When the 2020 Democratic presidential candidates debated foreign policy in the fall of 2019, Vermont Senator Bernie Sanders broke protocol by doing something the hyper-cautious consultants and strategists who strangle our politics invariably tell front-running contenders they cannot do. He demanded respect for the rights, and the lives, of the Palestinian people.
Sanders finished his campaign as one of the most influential members of the Senate, where he has argued with increasing urgency in recent days that “if the United States is going to be a credible voice on human rights on the global stage, we must recognize that Palestinian rights matters.”
The senator has emerged as the Senate’s most outspoken critic of what he decries as the “racist nationalism” of Israeli Prime Minister Benjamin Netanyahu and of Israeli air strikes on Gaza that have cost hundreds of Palestinian lives—including those of more than 60 children. There were hopes that those air strikes would end Friday morning when a negotiated cease-fire was set to begin. But they had already, in the words of United Nations Secretary-General António Guterres, turned Gaza into “a hell on earth.”
With the “unconscionable devastation” of Gaza in mind, the Senate Budget Committee chair said this week, “We must also take a hard look at nearly $4 billion a year in military aid to Israel. It is illegal for U.S. aid to support human rights violations.” On Thursday, he moved to block the US sale of $735 million in new weaponry to Israel.
Sanders says that, in addition to decrying the loss of Israeli lives, Congress must finally recognize that “Palestinian lives matter.”
Sanders is not alone in speaking up on an issue that too many Democrats continue to neglect. Representatives Alexandria Ocasio-Cortez (D-N.Y.), Rashida Tlaib (D-Mich.), and Mark Pocan (D-Wis.) are sponsoring a House resolution that parallels the senator’s proposal to block bomb sales to Israel. They’ve been joined by Representative Ilhan Omar, the Minnesota Democrat, who says, “But let’s make no mistake—even if the current escalation wasn’t raging, Congress should be questioning the sales of these types of weapons to Israel—and any country in the world that has committed human rights abuses.”
AOC, Tlaib, Pocan, and Omar were all backers of the 2020 presidential campaign in which Sanders flipped the script with a groundbreaking embrace of Palestinian rights during the November 2o, 2020, Democratic debate in Atlanta.
That night, at the close to his blistering response to a question from Andrea Mitchell about US relations with Saudi Arabia, in which the senator said diplomats should tell the Saudis and the Iranians “we are sick and tired of us spending huge amounts of money and human resources because of your conflicts,” Sanders pivoted. “And by the way,” he said, “the same thing goes with Israel and the Palestinians. It is no longer good enough for us simply to be pro-Israel. I am pro-Israel. But we must treat the Palestinian people as well with the respect and dignity that they deserve.”

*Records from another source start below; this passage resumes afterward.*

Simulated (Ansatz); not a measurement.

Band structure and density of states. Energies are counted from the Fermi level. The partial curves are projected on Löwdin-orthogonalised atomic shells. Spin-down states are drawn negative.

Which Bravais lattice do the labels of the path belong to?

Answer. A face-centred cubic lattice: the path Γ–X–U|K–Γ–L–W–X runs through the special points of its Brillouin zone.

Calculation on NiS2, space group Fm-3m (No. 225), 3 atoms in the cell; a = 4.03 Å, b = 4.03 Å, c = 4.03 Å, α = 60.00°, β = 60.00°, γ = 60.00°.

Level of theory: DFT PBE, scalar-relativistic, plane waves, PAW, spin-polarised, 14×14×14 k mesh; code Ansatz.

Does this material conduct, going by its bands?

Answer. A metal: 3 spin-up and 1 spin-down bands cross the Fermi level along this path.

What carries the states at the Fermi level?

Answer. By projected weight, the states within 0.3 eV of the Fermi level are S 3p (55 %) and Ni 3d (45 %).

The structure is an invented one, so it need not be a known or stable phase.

The hall erupted in applause. But Sanders kept right on going. “What is going on in Gaza right now, where youth unemployment is 70 percent or 80 percent, is unsustainable,” he said. “So we need to be rethinking who our allies are around the world, work with the United Nations, and not continue to support brutal dictatorships.”
That wasn’t the only point during the 2020 campaign where Sanders brought Palestine into the debate. The first Jewish American ever to win a major-party presidential primary went out of his way to argue in interviews and a prescient essay for Jewish Currents that declared: “We should be very clear that it is not antisemitic to criticize the policies of the Israeli government.”
“The forces fomenting antisemitism are the forces arrayed against oppressed people around the world, including Palestinians; the struggle against antisemitism is also the struggle for Palestinian
freedom,” wrote Sanders. “I stand in solidarity with my friends in Israel, in Palestine, and around the world who are trying to resolve conflict, diminish hatred, and promote dialogue, cooperation, and understanding.”
What Sanders did to create space for a broader debate about Palestinian rights, within the Democratic Party and in the broader politics of the United States, cannot be overstated. “Unprompted, Bernie Sanders invokes the Palestinians as a people that are deserving of respect and dignity,” marveled Palestinian-American activist Linda Sarsour on the night of the debate. “Wish my Palestinian grandmothers were still alive to hear it.” New York City Council member Brad Lander tweeted, “Props to Bernie Sanders for the courage to use the #DemDebate stage to speak up (as an American Jew & a supporter of Israel) for the rights & dignity of Palestinians.”
Today, as the discourse opens even more, Sanders is amplifying concern for Palestinians once again. In doing this, the independent senator is pressuring Democrats to abandon old ways of thinking about the conflict.
Sanders has penned a New York Times column headlined, “The U.S. Must Stop Being an Apologist for the Netanyahu Government.”
After Senate Republicans proposed a motion that echoed the Israeli prime minister’s hard-line stances, Sanders took to the chamber’s floor Wednesday to block it and offered a resolution of his own that read:
Whereas every Palestinian life matters; and
Whereas every Israeli life matters:
Now, therefore, be it
Resolved, That the Senate—
(1) urges an immediate cease-fire to prevent—
(A) any further loss of life; and
(B) further escalation of conflict in Israel and the Palestinian territories; and(2) supports diplomatic efforts—
(A) to resolve the Israeli-Palestinian conflict;
(B) to uphold international law; and
(C) to protect the human rights of Israelis and Palestine.
The Budget Committee chair upped the ante Thursday with his privileged resolution to prohibit the transfer of $735 million in Joint Direct Attack Munition variants and Small Diameter Bomb Increment I variants to the Israel military.
“At a moment when U.S.-made bombs are devastating Gaza, and killing women and children, we cannot simply let another huge arms sale go through without even a Congressional debate,” declares Sanders. “I believe that the United States must help lead the way to a peaceful and prosperous future for both Israelis and Palestinians. We need to take a hard look at whether the sale of these weapons is actually helping do that, or whether it is simply fueling conflict.”